Fast forward to now and TCA, while an older measure of performance, is ripe for adjustment and refinement, the panelists agreed. While back in the 1990s there were only a handful of straight line post-trade TCA providers, now there are myriad vendors peddling not just post-trade products but TCA that includes pre- and intra-trade information. And armed with newer products and information isn’t just about knowing how you are performing.

“Not knowing costs money,” said Michael Mollemans, Pavilion Global Markets’ Head of APAC Sales Trading, referring to the danger of not knowing the details of market microstructure and how it impacts routing decisions. “If you want the full picture of TCA and costs, you need to include some qualitative aspects into TCA that cover the entire trading process. You have to be able to anticipate changes in the marketplace.”

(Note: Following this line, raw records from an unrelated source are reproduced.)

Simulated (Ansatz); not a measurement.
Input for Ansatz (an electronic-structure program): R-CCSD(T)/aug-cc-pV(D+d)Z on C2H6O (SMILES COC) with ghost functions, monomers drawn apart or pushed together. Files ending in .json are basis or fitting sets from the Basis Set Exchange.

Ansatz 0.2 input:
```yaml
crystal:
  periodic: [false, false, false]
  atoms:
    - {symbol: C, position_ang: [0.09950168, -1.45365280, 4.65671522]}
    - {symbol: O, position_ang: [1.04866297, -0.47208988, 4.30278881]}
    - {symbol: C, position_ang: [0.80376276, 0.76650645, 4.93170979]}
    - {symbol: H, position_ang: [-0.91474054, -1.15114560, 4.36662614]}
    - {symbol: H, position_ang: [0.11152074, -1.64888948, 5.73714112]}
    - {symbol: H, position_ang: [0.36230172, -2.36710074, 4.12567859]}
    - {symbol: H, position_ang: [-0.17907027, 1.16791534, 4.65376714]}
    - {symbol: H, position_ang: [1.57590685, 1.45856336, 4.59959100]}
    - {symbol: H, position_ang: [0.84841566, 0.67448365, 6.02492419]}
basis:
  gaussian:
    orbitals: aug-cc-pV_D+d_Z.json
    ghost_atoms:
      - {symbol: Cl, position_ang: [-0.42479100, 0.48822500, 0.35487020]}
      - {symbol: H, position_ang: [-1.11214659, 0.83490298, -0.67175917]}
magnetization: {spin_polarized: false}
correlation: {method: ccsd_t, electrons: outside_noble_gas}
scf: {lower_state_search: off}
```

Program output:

“Five years ago we had navigation systems that told you the best way to get you from point A to point B. Today we have Waze, which takes real-time traffic conditions into account when making that recommendation. We see TCA evolving in a very similar manner,” Stino Milito, Co-COO of Dash Financial Technologies added. “TCA doesn’t have to be limited to being inside of an OMS or EMS or those providers – keeping it there really limits your options.”

Liquidmetrix’s Yegerman added that TCA providers such as his firm need to remain flexible in the systems they create and the always evolving market structures. He sees TCA as becoming more thematic in terms of addressing broad themes in the market structure – such as the usage of RFQ exchanges in Europe or Canada’s move towards refining its trade analytics and algorithms.

“TCA is always number four on the buy-sides’ list of priorities, numbers one through three always change and shift,” Yegerman quipped. “But number four always stays the same.”

Employees Retirement System of Texas’s Clements said that he sees TCA usage falling into two groups – clients who use it as a compliance box-checking exercise, and those who use it to help improve decision making and drive performance. And he reiterated he uses it for the latter and not the former.

So, what about artificial intelligence and machine learning? Are they being incorporated into TCA systems of the future?

“The future of TCA is it being able to determine which brokers and algos are suitable at one moment in time and then recalibrating itself for future moments,” Dash’s Milito said. “TCA should recalibrate with every trade and order.”

And while that made sense to the session’s panelists, it has yet to be seen in current market offerings. Liquidmetrix’s Yegerman and Pavilion’s Mollemans said the inclusion of AI or ML remains more hype and marketing hyperbole than anything else.

“We really need now is TCA for blocks. We’re in the markets for that,” Mollemans said. “Now.”